Let $E$ be a real Banach space. Let $\mathcal L(E)$ be the space of bounded linear operators on $E$ and $\mathcal K(E)$ its subspace consisting of compact operators. For $T \in \mathcal L(E)$,
- we denote by $N(T)$ its kernel and by $R(T)$ its range.
- we denote by $\rho(T)$ its resolvent set, by $\sigma(T)$ its spectrum, and by $EV(T)$ its set of eigenvalues. Then $EV(T) \subset \sigma(T) = \mathbb R \setminus \rho(T)$.
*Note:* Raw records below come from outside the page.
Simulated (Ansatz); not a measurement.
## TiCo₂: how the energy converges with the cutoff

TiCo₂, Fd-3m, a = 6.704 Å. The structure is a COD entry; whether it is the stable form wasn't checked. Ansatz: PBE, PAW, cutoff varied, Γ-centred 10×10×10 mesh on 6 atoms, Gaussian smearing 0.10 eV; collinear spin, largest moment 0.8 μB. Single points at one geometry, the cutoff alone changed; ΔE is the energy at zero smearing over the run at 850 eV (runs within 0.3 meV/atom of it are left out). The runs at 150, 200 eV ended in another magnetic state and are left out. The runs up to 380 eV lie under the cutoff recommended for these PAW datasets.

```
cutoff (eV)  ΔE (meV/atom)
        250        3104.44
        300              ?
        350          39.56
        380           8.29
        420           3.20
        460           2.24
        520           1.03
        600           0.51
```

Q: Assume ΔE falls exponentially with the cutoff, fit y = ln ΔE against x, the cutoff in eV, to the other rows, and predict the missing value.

I'm trying to solve an exercise in Brezis' Functional Analysis, i.e.,
Let $E := \ell^2$ with its norm $|\cdot|_2$. An element $x\in E$ is denoted by $x=(x_1, x_2, \ldots, x_n,\ldots)$. Consider the operators $$ \begin{align*} S_r x &= (0, x_1, x_2, \ldots, x_{n-1}, \ldots), \\ S_{\ell} x &= (x_2, x_3, x_4, \ldots, x_{n+1}, \ldots), \end{align*} $$ respectively called the right shift and left shift.
- Determine $\|S_r\|$ and $\|S_{\ell}\|$. Does $S_r$ or $S_{\ell}$ belong to $\mathcal{K}(E)$?
- Prove that $EV(S_r) = \emptyset$.
- Prove that $\sigma\left(S_r\right)=[-1,1]$.
There are possibly subtle mistakes that I could not recognize in below attempt of (2, 3). Could you please have a check on it? I'm also happy to see other approaches.
Clearly, $S_r$ is injective, so $0 \notin EV(S_r)$. Let $\lambda$ be a non-zero real number. For $x \in E$, $$ (S_r - \lambda I)x = (-\lambda x_1, x_1 -\lambda x_2, x_2 -\lambda x_3, \ldots, x_{n-1} -\lambda x_n, \ldots). $$
Then $(S_r - \lambda I)x=0$ iff $$ 0= -\lambda x_1 = x_1 -\lambda x_2 = x_2 -\lambda x_3 = \ldots = x_{n-1} -\lambda x_n = \ldots $$
It follows from $\lambda\neq 0$ that $0=x_1=x_2=\cdots=x_n=\cdots$. Then $(S_r - \lambda I)x=0$ iff $x=0$. Then $EV(S_r) = \emptyset$.
3.
By (1), $\|S_r\|=1$. By Proposition 6.7 (in the same book), $\sigma(S_r)$ is compact and $\sigma(S_r) \subset [-\|S_r\|, \|S_r\|]=[-1, 1]$. Let $\lambda \in [-1, 1]$. It remains to prove that $S_r - \lambda I$ is not bijective. By (2), it suffices to prove that $S_r - \lambda I$ is not surjective. Clearly, $S_r$ is not surjective. WLOG, we assume $\lambda \neq 0$. Assume $x, y\in E$ such that $(S_r - \lambda I)x =y$. Then $$ \begin{align*} -\lambda x_1&= y_1, \\ x_n-\lambda x_{n+1} &= y_{n+1} \quad \forall n \ge 1. \end{align*} $$
Then $x_{n+1} = \frac{x_n-y_{n+1}}{\lambda}$ for $n\ge1$. We pick $y_1 :=0, y_2 :=1$ and $y_n :=0$ for $n \ge 3$. Then $$ x_1=0, x_2=\frac{-1}{\lambda}, x_3 = \frac{-1}{\lambda^2}, \ldots, x_{n+1} = \frac{-1}{\lambda^n}, \ldots $$
Clearly, $|x|_2 = \infty$, which is a contradiction. Hence $y \notin R(S_r - \lambda I)$. This completes the proof.